The next line of pianists won’t be European
mainThese are the finalists, announced today, in the first Cliburn International Junior Piano Competition, taking place in in Fort Worth, Texas:
Alim Beisembayev, 17 (Kazakhstan)
Youlan Ji, 16 (China)
Yukine Kuroki, 16 (Japan)
Wei Luo, 16 (China)
Arsenii Mun, 16 (Russia)
Evelyn Mo, 16 (United States)
And this is somehow a problem?
Did someone say it was a problem?
In any case, this is not a new trend, is it? It’s been the case for a few decades now.
At the Trossingen State Conservatory where my wife teaches in Germany, there are 27 applicants auditioning for the degree program called “Konzertexam” (more-or-less the German conservatories’ equivalent of a doctoral program.) Twenty-five applicants are Asian and 2 are Western. None are German. The acceptance rate is very low.

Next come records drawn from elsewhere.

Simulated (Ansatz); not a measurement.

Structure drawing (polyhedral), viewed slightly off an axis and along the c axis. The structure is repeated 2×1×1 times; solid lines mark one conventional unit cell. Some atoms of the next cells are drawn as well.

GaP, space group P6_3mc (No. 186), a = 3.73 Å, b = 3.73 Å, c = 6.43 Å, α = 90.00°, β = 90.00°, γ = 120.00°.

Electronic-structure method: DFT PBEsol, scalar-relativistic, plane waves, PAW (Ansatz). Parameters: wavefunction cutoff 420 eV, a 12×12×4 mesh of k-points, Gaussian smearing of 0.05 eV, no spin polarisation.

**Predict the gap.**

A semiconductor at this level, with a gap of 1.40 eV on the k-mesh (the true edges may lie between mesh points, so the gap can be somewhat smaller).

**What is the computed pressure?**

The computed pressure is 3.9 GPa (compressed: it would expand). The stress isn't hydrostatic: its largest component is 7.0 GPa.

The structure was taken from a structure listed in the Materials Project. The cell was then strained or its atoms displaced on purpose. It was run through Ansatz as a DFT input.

I can’t say I care which country a given pianist comes from, or what ethnicity he or she is. Musicality, tone, and technique are more crucial, whether the pianist in question is European, Asian, American, or Martian.
That said, I note with sadness the decades long decline of musical education in the United States.
Hank writes, “decades long decline of musical education in the United States.”
Interesting that 3 of these pianists are currently studying in the “declining” US. 🙂
How nice for these three that they are studying in the US. It doesn’t change the fact that public schools, which are where the majority of US students go, have drastically cut back on arts education in the last 30+ years.
The field will eventually even out, as future generations of Asians become more westernized and exert less control over their children’s activities. To be specific, most of the current crop of Asian music students are Chinese – whereas 30 years ago they were mostly Korean.
They haven’t yet realized the futility of the attempt to make a living as a “concert pianist”. Westerners cottoned on to that fact a decade ago.